6-2 SECTION 203(b) HOME MORTGAGE INSURANCE. Section
203(b) Home Mortgage Insurance insures lenders against
losses on mortgage loans used to finance the purchase of
proposed, under construction, or existing one- to four-family
dwellings or manufactured homes, as well as to refinance
indebtedness on existing housing.
A. Maximum Insurable Mortgage-Purchase Transactions.
Determined by the lesser of the statutory maximum loan limit
or the applicable LTV ratio. Statutory limits may be 50% higher
in Alaska, Hawaii, Guam, and the Virgin Islands. Dollar
limitations may be increased by up to 20% if the increase is
directly attributable to the cost and installation of a solar
energy system in the property.
1. Statutory Loan Limits. Limits in high-cost areas are based
upon median sales prices in the area. The statutory loan limits
can be found on the HUD Web site at www.hud.gov or by
accessing FHA Connection at https://entp.hud.gov/clas/.

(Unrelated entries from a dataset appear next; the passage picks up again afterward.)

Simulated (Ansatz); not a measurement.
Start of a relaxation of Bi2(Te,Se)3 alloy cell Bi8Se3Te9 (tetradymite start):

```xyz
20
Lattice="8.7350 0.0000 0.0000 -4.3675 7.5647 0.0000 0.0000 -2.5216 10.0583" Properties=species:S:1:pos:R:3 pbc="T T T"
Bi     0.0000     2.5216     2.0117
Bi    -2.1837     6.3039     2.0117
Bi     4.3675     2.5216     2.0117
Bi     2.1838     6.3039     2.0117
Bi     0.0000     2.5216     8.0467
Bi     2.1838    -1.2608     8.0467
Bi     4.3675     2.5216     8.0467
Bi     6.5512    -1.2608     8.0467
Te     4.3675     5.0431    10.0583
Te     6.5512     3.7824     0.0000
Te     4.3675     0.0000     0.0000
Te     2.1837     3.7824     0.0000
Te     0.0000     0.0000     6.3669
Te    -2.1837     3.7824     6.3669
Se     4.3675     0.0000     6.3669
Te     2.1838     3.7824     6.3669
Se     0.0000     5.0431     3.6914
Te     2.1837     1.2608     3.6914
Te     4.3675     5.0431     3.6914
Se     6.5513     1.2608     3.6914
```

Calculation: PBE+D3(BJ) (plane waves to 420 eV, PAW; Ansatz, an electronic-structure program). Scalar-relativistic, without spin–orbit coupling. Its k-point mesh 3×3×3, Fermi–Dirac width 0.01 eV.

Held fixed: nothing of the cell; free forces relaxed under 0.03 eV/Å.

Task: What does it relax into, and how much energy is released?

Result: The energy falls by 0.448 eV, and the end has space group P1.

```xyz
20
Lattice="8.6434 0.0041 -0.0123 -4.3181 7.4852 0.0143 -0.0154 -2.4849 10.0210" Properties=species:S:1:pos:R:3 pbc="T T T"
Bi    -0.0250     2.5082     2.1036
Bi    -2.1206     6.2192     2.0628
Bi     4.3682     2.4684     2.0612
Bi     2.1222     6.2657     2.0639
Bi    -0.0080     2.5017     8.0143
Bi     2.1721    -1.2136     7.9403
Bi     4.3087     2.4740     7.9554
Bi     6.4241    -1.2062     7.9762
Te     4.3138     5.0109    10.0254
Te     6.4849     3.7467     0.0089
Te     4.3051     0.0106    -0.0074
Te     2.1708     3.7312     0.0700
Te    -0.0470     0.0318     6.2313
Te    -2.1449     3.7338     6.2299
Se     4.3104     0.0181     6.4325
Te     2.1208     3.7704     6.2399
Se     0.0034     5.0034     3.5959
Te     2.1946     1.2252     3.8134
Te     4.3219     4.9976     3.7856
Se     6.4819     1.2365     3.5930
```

2. Maximum LTV Ratios. The maximum LTV for a property will
depend upon its stage of construction (proposed construction,
under construction, or existing home), its appraised value and
sales price, and whether it is located in a state with high closing
costs or low closing costs. The maximum LTVs are as follows:
Maximum Loan-to-Value Percentages
Low Closing Costs States
98.75 percent: For properties with values/sales price equal to
or less than $50,000.
97.65 percent: For properties with values/sales prices in
excess of $50,000 up to $125,000.
97.15 percent: For properties with values/sales prices in
excess of $125,000.
High Closing Costs States
98.75 percent: For properties with values/sales prices equal to
or less than $50,000.
97.75 percent: For properties with values/sales prices in
excess of $50,000.
Although the UFMIP may be financed, it is not considered part
of the loan amount when applying these ratios. See HUD
Handbook 4155.1 for additional information on maximum LTVs
for properties in different stages of construction and for
refinance transactions.
B. Minimum Investment. Borrowers are required to invest the
difference between the total acquisition cost (sales price, cost
of any required repairs paid for by the borrower, and total
closing costs to be paid by the borrower), and the amount of
the mortgage to be insured. The borrower's minimum
investment must be:
1. Principal Residence. Not less than 3% of the sales price.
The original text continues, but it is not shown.